2. Hydrogen Peroxide - Diluting 1 part hydrogen peroxide with 4 parts water and allowing this to soak the top 2 inches of your plants will kill fungus gnat eggs and larvae in the plant soil. It works best if you use this when the soil is on the dry side. You may hear the peroxide fizzing, this is normal. Fungus gnats develop from egg to an adult gnat in 3 to 4 weeks. You will want to repeat the peroxide treatment once a week for 4 consecutive weeks to ensure any new eggs that may have been laid during the treatment process are destroyed.

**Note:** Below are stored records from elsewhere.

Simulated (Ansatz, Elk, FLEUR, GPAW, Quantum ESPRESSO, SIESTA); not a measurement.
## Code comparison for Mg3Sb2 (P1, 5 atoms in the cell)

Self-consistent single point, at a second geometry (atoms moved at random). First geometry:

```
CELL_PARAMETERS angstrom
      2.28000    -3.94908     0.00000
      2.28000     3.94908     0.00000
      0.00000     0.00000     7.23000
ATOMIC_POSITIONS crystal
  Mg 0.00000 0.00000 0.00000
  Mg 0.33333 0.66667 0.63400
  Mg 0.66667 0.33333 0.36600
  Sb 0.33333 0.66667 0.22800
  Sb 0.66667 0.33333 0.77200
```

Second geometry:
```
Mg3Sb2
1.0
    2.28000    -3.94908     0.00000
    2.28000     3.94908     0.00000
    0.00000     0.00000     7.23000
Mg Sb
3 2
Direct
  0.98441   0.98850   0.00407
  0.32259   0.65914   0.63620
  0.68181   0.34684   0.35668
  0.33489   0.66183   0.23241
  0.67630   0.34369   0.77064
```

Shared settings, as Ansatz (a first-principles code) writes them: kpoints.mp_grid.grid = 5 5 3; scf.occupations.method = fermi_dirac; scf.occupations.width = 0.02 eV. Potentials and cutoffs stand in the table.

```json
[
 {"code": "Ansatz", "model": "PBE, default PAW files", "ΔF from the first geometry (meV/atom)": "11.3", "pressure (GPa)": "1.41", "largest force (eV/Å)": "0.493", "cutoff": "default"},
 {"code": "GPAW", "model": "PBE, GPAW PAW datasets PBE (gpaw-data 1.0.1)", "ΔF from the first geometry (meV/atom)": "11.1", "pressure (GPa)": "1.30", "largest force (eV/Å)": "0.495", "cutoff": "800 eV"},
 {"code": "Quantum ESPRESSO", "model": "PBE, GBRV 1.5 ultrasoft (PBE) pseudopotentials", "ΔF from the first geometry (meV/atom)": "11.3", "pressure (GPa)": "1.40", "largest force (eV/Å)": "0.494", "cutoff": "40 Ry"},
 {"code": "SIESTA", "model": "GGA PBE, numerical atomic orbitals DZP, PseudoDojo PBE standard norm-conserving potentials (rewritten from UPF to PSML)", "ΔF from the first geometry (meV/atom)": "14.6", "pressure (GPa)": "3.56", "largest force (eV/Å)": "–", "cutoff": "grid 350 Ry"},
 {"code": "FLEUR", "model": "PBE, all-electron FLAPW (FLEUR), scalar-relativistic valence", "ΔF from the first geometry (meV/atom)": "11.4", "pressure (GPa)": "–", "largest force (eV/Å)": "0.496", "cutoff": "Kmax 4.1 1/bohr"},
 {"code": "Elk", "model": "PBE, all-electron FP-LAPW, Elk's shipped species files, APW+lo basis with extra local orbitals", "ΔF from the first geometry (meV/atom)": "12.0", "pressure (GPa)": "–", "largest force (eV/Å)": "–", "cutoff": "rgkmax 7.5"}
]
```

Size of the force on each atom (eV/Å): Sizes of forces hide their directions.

3. Bottom Watering Your Plants - Fungus gnats thrive on warm, moist soil. To reduce fungus gnat growth, water your plants from the bottom for the duration of your fungus gnat infestation. Set plants in a pan of water and allow them to soak up water, keeping the top two inches of the soil dry, rather than pouring water on the surface of the soil. This works well with larger plants but does not work when you are growing seedlings that may only be planted in two inches of soil to begin with. Keep watering to a minimum and plants on the dry side for the duration of your fungus gnat infestation.
4. Cinnamon - Cinnamon is a natural insect repellant. It is relatively inexpensive to buy. Sprinkle a layer of cinnamon on the surface of your plant soil to discourage fungus gnats.
5. Diatomaceous Earth - Diatomaceous earth, or DE for short, is made from fossilized remains from aquatic organisms. Its small edges are abrasive to insects, cutting into their exoskeleton and killing them. DE works only when dry. Take care not to inhale as it can be damaging to lung tissue. To use diatomaceous earth for fungus gnat treatment, sprinkle on the dry surface of your plants and keep it dry by only bottom watering your plants for 4 weeks.
6. Neem Oil - Neem oil can be used to treat fungus gnats by spraying thoroughly on plants and soil every 4 days for 4 weeks.
7. Young Living Essential Oil Spray - I have made this essential oil spray using Young Living Thieves cleaner along with a few other oils and have had success treating a variety of plant pests. Use the recipe below and spray plants and soil every 4 days for 4 weeks. The key here is consistency.
8. Sand - Cover the surface of the soil with 1/4 inch layer of sand to prevent fungus gnats from burrowing into the soil to lay eggs.
Fungus gnats can be so persistent and can be quite difficult to completely get rid of. One female can lay up to 200 eggs! As far as what treatments you choose, I would suggest for sure trying to go easy on the watering and allowing your plants to stay on the dry side then choosing a spray or a soil treatment and staying very consistent with it for the 4 week life-cycle duration of a fungus gnat.